What We Learned Building AI Inside One of the Most Compliance-Intensive Operations We Run

By Sooraj Chandran, Group Product Manager, International, Justworks

I want to tell you a story about building AI inside a high-stakes environment, and I want to tell all of it, including the part where something broke.

Project Turing is an AI Co-Pilot built for Justworks' international EOR operations team. EOR, employer of record, is the service we provide to small businesses hiring employees outside the United States. We are the legal employer in those countries on the customer's behalf. We own the compliance obligations, the tax filings, the entity structures, the employment agreements. The customer gets an international employee. We get the responsibility of making sure everything is done correctly across 50 countries, each with its own employment law and regulatory environment.

This is not a simple environment to layer AI on top of. The stakes are high. The edge cases are real. And a wrong answer carries legal and financial consequences for a small business that trusted us to get it right.

Which is exactly why it is the right environment to build AI in. Because if you can make AI trustworthy here, you have proven something meaningful about what AI can do in high-compliance, high-stakes work.


Why we started here

The international ops team was spending an enormous proportion of their time on work that was mechanical, pattern-based, and high-volume. Looking up employment agreement clauses. Cross-referencing job descriptions against compliance requirements. Pulling together information from multiple systems to answer a question that a consultant already knew how to answer. They just needed the data assembled first.

That is the kind of work AI is genuinely well-suited for: removing the assembly work that sits in front of judgment so the humans can spend their time on the parts that actually require expertise.

The goal from the beginning was to give our people back the time they were spending on work that did not require them, so they could spend more of their time on the work that did.

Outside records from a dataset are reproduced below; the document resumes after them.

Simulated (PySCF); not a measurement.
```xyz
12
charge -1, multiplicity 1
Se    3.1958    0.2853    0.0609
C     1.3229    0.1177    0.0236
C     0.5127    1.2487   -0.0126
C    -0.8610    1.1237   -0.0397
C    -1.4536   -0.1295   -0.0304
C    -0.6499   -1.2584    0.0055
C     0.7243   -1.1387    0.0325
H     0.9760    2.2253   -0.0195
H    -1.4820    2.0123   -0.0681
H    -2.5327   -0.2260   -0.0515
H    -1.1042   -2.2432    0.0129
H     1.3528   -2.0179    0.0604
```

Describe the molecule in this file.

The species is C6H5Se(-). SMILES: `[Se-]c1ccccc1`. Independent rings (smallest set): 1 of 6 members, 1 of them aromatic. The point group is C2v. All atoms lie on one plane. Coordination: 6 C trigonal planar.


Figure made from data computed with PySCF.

What we built and how we built it

We started with a team of two. No large project team, no lengthy planning phase. A clear problem, a clear standard, and a commitment to ship something real as fast as possible so we could learn from it.

The standard we held ourselves to was simple: the output has to be trustworthy enough that our people will actually rely on it. Accurate, consistent, and grounded in the specific compliance context of the country and situation in question.

In a single week recently, that team of two shipped five new capabilities. Usage more than doubled in that same week. Messages went from 188 to 426, a 127% increase. Unique conversations nearly tripled, from 64 to 179. Token usage spiked 3.5x, disproportionate to message growth, which tells us the queries are getting more complex, not just more frequent. People are asking harder questions.

The reaction from Julio, one of our international consultants, after completing a task in under 10 minutes that would otherwise have taken multiple people several days: "Honestly, wow, blown away."

That is the signal we were building toward. A person who does this work every day telling us that something genuinely changed.


What broke and what it told us

A few weeks in, we tried something more ambitious.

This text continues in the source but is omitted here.